Re: INSERT...ON DUPLICATE KEY LOCK FOR UPDATE

From: Peter Geoghegan <pg(at)heroku(dot)com>
To: Stephen Frost <sfrost(at)snowman(dot)net>
Cc: Robert Haas <robertmhaas(at)gmail(dot)com>, Andres Freund <andres(at)2ndquadrant(dot)com>, Pg Hackers <pgsql-hackers(at)postgresql(dot)org>
Subject: Re: INSERT...ON DUPLICATE KEY LOCK FOR UPDATE
Date: 2013-09-21 22:40:42
Message-ID: CAM3SWZTe2BjohvWmD5fAV1+3G-CQO4TzvBoSLwK0qG4wio_fwg@mail.gmail.com
Views: Raw Message | Whole Thread | Download mbox | Resend email
Thread:
Lists: pgsql-hackers

Hi Stephen,

On Fri, Sep 20, 2013 at 6:55 PM, Stephen Frost <sfrost(at)snowman(dot)net> wrote:
> I'm not sure I follow this completely- you're saying that a definition
> of 'upsert' which includes having to lock rows which aren't in your
> current snapshot (for reasons stated) isn't a useful one. Is the
> implication that a useful definition of 'upsert' is that it *doesn't*
> have to lock rows which aren't in your current snapshot, and if so, then
> what would the semantics of that upsert look like?

No, I'm suggesting that the useful semantics are that it does
potentially lock rows not yet visible to our snapshot that have
committed - the latest row version. I see no alternative (we can't
throw a serialization failure at read committed isolation level), and
Andres seemed to agree that this was the way forward. Robert described
problems he saw with this a few years ago [1]. It *is* a problem (we
need to think very carefully about it), but, as I've said, it is a
problem that anyone implementing this feature for a Snapshot
Isolation/MVCC database would have to deal with, and several have.
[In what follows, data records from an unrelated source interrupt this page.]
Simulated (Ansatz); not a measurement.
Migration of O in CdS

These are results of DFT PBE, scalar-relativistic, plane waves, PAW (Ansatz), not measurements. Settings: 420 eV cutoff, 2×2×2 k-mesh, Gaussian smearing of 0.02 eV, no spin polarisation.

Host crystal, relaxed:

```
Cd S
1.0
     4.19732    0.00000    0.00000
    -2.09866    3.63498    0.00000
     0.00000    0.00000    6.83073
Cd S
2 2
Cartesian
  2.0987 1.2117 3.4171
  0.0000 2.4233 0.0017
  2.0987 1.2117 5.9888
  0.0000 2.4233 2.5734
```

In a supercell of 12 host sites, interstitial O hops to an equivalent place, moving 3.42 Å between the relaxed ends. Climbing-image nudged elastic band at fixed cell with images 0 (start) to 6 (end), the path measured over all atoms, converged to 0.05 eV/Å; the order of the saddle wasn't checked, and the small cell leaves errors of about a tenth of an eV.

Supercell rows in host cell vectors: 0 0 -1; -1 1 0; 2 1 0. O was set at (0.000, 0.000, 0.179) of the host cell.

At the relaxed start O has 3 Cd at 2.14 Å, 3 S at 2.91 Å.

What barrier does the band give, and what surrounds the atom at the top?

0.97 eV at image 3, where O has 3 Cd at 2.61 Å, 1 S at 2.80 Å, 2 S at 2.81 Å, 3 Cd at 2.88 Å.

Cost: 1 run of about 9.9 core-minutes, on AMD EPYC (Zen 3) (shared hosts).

So, what the patch does right now is (if you squint) analogous to how
SELECT FOR UPDATE uses EvalPlanQual already. However, instead of
re-verifying a qual, we're re-verifying that the value locking has
identified the right tid (there will probably be a different one in
the subsequent iteration, or maybe we *can* go insert this time). We
need consensus across unique indexes to go ahead with insertion, but
once we know that we can't (and have a tid to lock), value locks can
go away - we'll know if anything has changed about the tid's logical
row that we need to care about when row locking. Besides, holding
value locks while row locking has deadlock hazards, and, because value
locks only stop insertions *finishing*, holding on to them is at best
pointless.

The tid we get from locking, that points to a would-be duplicate heap
tuple has always committed - otherwise we'd never return from locking,
because that blocks pending the outcome of a duplicate-inserting-xact
(and only returns the tid when that xact commits). Even though this
tuple is known to be visible, it may be deleted in the interim before
row locking, in which case restarting from before value locking is
appropriate. It might also be updated, which would necessitate locking
a later row version in order to prevent race conditions. But it seems
dangerous, invasive, and maybe even generally impossible to try and
wait for the transaction that updated to commit or abort so that we
can lock that later version the usual way (the usual EvalPlanQual
looping thing) - better to restart value locking.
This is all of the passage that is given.